Australia's north lures HK visitors
HONG Kong and Singapore tourists are flocking to North Queensland, boosting occupancy in top hotels in Cairns to as high as 98 per cent.
According to Far North Queensland Promotion Bureau (FNQPB) statistics, four-star and five-star hotels are recording an increasing number of Singapore and Hong Kong visitors since direct flights started late last year.
Cathay Pacific also offers packages which a spokesman said have attracted strong interest.
''Hong Kong people have been to most places, so the interest is in going somewhere different,'' he said.
The FNQPB reported a visitor peak during the Lunar New Year holidays in February, when occupancies soared to 95 to 98 per cent in top hotels, which industry sources say was mostly due to Hong Kong and Singapore visitors.
Tourism leaders hope to sustain the interest by offering developing infrastructure, including bigger shopping centres, at least one university, and a casino and convention centre in the next two years.
Expressions of interest to develop a hotel site adjoining the convention centre are expected to be called in the next few months.
Geoff Donaghy, who has headed the promotion bureau for five years and will become managing director of the new Cairns Convention Centre early next month, said the region's marketing strategy was to not put all its eggs in one basket.
''We have worked to offer a basketful of attractions suitable for a wider market, with a number of different types of appeal,'' he said.
The region has targeted North Asia, particularly Taiwan, South Korea and Hong Kong, as the biggest potential source of tourists for the next five to eight years.
Developments such as the casino and convention centre, scheduled for completion in the next two years, are also expected to draw Asian business visitors interested in more than natural attractions.
Mr Donaghy was involved in the launch of Ramada Reef Resort - a precursor of Australia's eco-tourism boom - as its marketing director in 1986.
He said the region's natural attractions such as the Great Barrier Reef and rain forest were well-known, and the industry was now moving further into developments to suit the Asian market.
The first step was provision of access through the international airport and direct flights, and it was developing infrastructure including quality hotels, tours and cruising.
Shopping complexes and golf courses were increasing in number and size, which would suit Hong Kong tastes, he said.
Mr Donaghy said the casino, due to open by the end of next year, could attract Asian gamblers.
The nearby convention centre, a government project, was also set to host its first event in early 1996.
It will be managed by Cairns Facilities Corp, of which International Facilities Corp (IFC), which had a consulting role in the Hong Kong Convention Centre, is the parent company.
The Cairns centre is expected to be of international standard with seating capacity for 2,400, located within walking distance of central city hotels, including the Hilton and Radisson Pacific.

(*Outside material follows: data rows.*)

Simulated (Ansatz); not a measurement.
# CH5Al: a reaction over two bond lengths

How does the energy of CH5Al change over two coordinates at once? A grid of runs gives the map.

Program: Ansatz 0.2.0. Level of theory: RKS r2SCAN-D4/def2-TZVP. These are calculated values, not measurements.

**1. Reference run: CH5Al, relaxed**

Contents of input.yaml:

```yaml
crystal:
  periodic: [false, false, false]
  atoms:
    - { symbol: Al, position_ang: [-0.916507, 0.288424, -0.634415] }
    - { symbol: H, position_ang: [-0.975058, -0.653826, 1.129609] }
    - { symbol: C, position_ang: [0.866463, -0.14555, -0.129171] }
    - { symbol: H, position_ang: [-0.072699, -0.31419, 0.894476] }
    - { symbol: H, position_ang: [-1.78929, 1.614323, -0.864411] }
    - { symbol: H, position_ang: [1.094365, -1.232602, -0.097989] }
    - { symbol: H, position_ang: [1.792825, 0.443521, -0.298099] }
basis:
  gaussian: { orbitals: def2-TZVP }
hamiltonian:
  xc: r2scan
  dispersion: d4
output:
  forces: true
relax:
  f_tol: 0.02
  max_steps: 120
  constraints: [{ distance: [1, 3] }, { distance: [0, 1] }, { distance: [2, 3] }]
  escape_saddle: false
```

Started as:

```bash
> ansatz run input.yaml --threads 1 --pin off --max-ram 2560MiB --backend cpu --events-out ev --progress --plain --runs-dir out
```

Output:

Mr Donaghy said the facility could help make Cairns the forum for Australian and Asian businesses.
''We would like to become the link between business communities in Asia, Australia and the South Pacific,'' he said.
Trade and education links, including a Taiwanese proposal to open a university also could foster longer-term ties.
A Brisbane-based spokesman for the Department of Administrative Services said the convention centre would target the niche market for corporate incentive conventions of about 600 delegates.
Expressions of interest are expected to be called within the next two months to develop an adjoining site for a 31/2 to four-star hotel with 250 to 350 rooms.
Statistics from the Cairns Region Tourism Strategy - compiled by tourism, port and recreation bodies - suggest the downturn bottomed out in 1991 and reversed direction, with the number of international visitors climbing to 508,000 in 1992.
The number of nights they stayed also climbed to more than 3.3 million in 1992.